Guild of One-Name Studies
One-name studies, Genealogy
James Arthur Rayment was born on 6th September 1889 at Balwyn in Melbourne, Victoria, Australia. He was the fourth of eight children from the marriage of James Rayment and Harriet Ratten but was only eight years old when his mother Harriet died. Brought up by his father he did reasonably well at school, after leaving which he earned his living as a carpenter until (at the age of 26 and being still unmarried) he decided to join the Armed Forces following the lead of his younger brother William.

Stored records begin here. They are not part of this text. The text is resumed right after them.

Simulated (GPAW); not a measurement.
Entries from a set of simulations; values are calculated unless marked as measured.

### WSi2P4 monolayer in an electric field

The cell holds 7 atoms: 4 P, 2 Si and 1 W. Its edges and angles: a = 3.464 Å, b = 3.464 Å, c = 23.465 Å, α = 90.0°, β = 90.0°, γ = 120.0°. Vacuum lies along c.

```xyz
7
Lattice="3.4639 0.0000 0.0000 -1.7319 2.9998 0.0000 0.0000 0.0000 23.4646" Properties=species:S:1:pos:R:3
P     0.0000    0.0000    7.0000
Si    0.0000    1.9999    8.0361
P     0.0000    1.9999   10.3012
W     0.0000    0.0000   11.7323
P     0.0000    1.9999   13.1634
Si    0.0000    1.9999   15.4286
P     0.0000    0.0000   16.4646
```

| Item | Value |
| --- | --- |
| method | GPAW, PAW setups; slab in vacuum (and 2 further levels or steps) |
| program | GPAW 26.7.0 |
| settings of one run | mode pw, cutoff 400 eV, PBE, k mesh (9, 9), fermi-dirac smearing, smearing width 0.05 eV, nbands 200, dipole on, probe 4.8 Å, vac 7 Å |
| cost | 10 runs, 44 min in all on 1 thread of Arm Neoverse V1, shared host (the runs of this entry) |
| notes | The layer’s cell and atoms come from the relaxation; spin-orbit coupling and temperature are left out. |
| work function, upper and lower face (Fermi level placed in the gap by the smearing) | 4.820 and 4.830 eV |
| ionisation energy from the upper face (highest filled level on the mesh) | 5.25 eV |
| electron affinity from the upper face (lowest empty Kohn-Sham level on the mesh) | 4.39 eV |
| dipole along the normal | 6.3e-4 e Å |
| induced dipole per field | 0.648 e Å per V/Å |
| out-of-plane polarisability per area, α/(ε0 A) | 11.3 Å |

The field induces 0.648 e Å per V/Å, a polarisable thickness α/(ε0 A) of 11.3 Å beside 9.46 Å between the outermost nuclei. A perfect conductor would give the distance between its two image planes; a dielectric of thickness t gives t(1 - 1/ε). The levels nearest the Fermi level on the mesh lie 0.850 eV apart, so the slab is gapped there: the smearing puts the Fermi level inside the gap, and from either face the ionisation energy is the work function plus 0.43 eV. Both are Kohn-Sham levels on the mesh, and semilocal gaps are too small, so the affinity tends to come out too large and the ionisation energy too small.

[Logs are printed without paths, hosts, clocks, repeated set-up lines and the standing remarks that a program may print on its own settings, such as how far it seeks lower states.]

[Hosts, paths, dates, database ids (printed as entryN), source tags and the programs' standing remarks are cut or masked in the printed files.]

On 14th July 1915, he enlisted at Melbourne into the 5th Field Company Engineers and on 24th November 1915, after four months military training, he embarked on the ship HMAT (His Majesty’s Australian Transport) Ceramic, bound for the conflict in Europe. He was first a sapper, then promoted to corporal, then acting sergeant in the field, then sergeant, then sergeant-major. He was decorated, firstly for devotion to duty at all times and under all circumstances sometimes under shell fire, dated 14th June 1916, then again on 13th September 1916 ‘for gallant work at Pozieres on the night of the 3/4th August.- ‘Sergeant Rayment’s section had to construct H.G. emplacements in the captured German trenches. In one position which was swept with machine gun fire, he ordered the sappers to work in the trench and he took the risky work on top of the parapet and carried it out. His work in laying out new work on the same night is to be highly commended’.
Sadly it was only a couple of months after he was decorated for the second time that his younger brother William died from wounds received during the siege by the Ottoman Army of Kut-El-Amara in Iraq and a further two weeks later that his father died in Australia.
He was in Port Said in Egypt, Marseilles in France and Belgium and it was on 16th December 1916 whilst serving in France that he was awarded the MM (Military Medal).
James managed to survive the rest of the war, at the end of which he asked for free passage from England to Australia for his fiancé, and so it was on 12th June 1920 that he married Lilian Sarah Smith in Victoria, Australia. They had six children, one of whom, Kenneth Rayment, died as a Prisoner of War on the Burma Railway during the Second World War.
Having survived two World Wars, James died on 14th September 1973 at Tweed Heads in New South Wales, Australia, and was buried there aged 84.